In the light of The Last Dance documentary, it’s an interesting thought experience to replace Ron Harper with Allen Iverson and try to imagine the relationship Jordan would have with a supremely talented point guard who had a tendency to cut corners.
In 2016, Iverson admitted something that is punishable by death in Jordan’s eyes: “I would never lift weights, and train and stuff like that because shit was too heavy.”
Iverson was known to miss practices, and skip out on hitting the weight room consistently, but a recent revelation made by Larry Platt, author of Iverson’s biography Only The Strong Survive, may take the cake. Or the Loaded Taco Grande Burrito.
“There [was] a moment where he disappears from practice because his guy Gary Moore had Taco Bell outside in the little hallway [at the practice facility],” Platt told Rich Hofmann of The Athletic. “Allen goes out, downs a few burritos, and then comes running back in and rejoins the scrimmage.”

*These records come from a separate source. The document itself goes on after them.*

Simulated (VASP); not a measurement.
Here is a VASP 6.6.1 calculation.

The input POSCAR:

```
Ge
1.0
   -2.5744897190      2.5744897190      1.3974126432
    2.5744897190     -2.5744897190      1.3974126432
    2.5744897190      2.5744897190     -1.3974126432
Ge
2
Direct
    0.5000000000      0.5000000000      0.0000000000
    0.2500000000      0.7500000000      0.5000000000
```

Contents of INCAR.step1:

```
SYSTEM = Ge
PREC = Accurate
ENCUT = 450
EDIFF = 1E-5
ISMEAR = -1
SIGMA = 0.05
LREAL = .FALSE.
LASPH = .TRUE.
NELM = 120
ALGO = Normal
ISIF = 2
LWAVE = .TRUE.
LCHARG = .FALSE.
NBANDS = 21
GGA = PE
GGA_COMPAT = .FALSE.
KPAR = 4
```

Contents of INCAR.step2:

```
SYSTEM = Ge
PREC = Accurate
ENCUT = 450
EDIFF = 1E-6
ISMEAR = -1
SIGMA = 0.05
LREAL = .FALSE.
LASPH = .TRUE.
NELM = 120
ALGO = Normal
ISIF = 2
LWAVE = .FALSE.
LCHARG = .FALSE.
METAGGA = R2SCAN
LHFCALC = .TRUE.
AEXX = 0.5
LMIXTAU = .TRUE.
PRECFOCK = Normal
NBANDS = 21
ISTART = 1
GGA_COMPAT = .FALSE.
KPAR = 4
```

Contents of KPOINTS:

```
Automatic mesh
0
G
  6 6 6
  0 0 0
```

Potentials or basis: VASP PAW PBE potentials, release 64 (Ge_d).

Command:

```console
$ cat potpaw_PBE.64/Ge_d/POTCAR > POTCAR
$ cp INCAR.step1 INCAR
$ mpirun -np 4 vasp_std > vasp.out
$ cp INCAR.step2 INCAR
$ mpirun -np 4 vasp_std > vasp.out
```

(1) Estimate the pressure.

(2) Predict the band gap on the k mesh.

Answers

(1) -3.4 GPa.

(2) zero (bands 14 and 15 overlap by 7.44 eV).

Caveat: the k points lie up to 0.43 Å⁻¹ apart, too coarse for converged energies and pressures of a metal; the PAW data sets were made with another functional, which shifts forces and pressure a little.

Former 76ers sideline reporter, Dei Lynam, confirmed Iverson’s love for the fast food chain that causes uncontrollable bouts of diarrhea.
“There was a reason we took him [to Taco Bell] when they would do the “Fan Day” (events), where they would stick players in different parts of the city.”
Can you imagine housing a stoner’s feast from Taco Bell and then going back to practice to run suicides? I wouldn’t wish that on my worst enemy’s butthole.